The global garment and footwear industry that is worth $2.4 trillion employs workers from all over the world.
Clothes and shoes produced by companies such as H&M, GAP, and Walmart make their way into stores and onto racks in the United States, Australia, Canada, Europe, and Japan. This labor is acquired from countries in Asia, Latin America among others.
The Asian garment industry has roughly 55 million women employees, which makes them about 80% of the total workforce. There have been numerous studies conducted that reveal the prevalence of gender-based violence in the garment supply chain. Factory owners and managers are bending and even breaking local labor compliance rules that govern the management of their employees. According to statistics, 75% of workers in the garment industry in Bangladesh have been verbally abused at work while 20% of them are victims of physical abuse. Workers in India and Cambodia share a similar story. Female employees are being dismissed because of pregnancy, denied maternity leaves, retaliated against for joining or forming unions, and forced into working overtime or otherwise risking losing their jobs.

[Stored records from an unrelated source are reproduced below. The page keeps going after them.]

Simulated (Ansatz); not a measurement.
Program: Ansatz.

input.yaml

One victim, Radhika, who is a single mother with a physically challenged daughter works in H&M’s Bengaluru garment factory. In September 2017, she was hit and kicked for not achieving the production target. Shahida, a 26-year-old former sewing machine operator in a Walmart supplier factory in Dhaka was sexually harassed by a male employer in exchange for a promotion. When she refused his advances, he threatened to fire her. A few days later, she was asked by her general manager to resign immediately, a decision the Human Resources team deemed out of their hands. Even the police couldn’t accept her complaint as there was no evidence backing it up. She was bullied by management and overworked until she saw no better option than to quit. The company did not pay her gratuity for the time she’d worked with them.
Radhika and Shahida are just two stories amongst hundreds of women workers in garment factories that face gender-based abuse. They also complain of the physical effects resulting from long work hours of relatively manual tasks: ulcers, piles and even varicose veins due to standing and hunching over machinery for longer than required hours. H&M’s Haryana supplier factories have an unpredictable fire and rehire system that they use to avoid paying benefits associated with seniority. Majority of these workers end up accepting the abuse because of a fear of retaliation even in countries with strict whistleblower laws.
The Global Coalition behind the Reports
Recently, a coalition of worker-rights organizations banded together to address the issue of gender-based workplace violence, a matter whose discussion is long overdue.
A new research report titled “Gender Based Violence in the H&M Garment Supply Chains” was recently released. It covers the H&M supply chains in Cambodia, India, and Bangladesh. In this report, H&M is called out for the following labour incompliant activities:
- Unauthorized subcontracting
- Denial of freedom of association
- Failure to require independent monitoring and gender cultures of impunity among perpetrators of violence
- Preventing women from receiving accountability and relief
This report and others revealing the malpractices of other supply chains in Asia were compiled and presented by trade unions, worker rights and human rights organizations such as Society of Labour and Development, Asia Floor Wage Alliance (AFWA), Global Labour Justice, and CENTRAL Cambodia. The reports were released ahead of the International Labour Conference being held in Geneva. They come at a time when negotiations are underway at the International Labour Organisation to establish a global standard on women’s labor rights. These negotiations will also call for strong accountability for women who face violence, harassment, and abuse in supply chains across the world.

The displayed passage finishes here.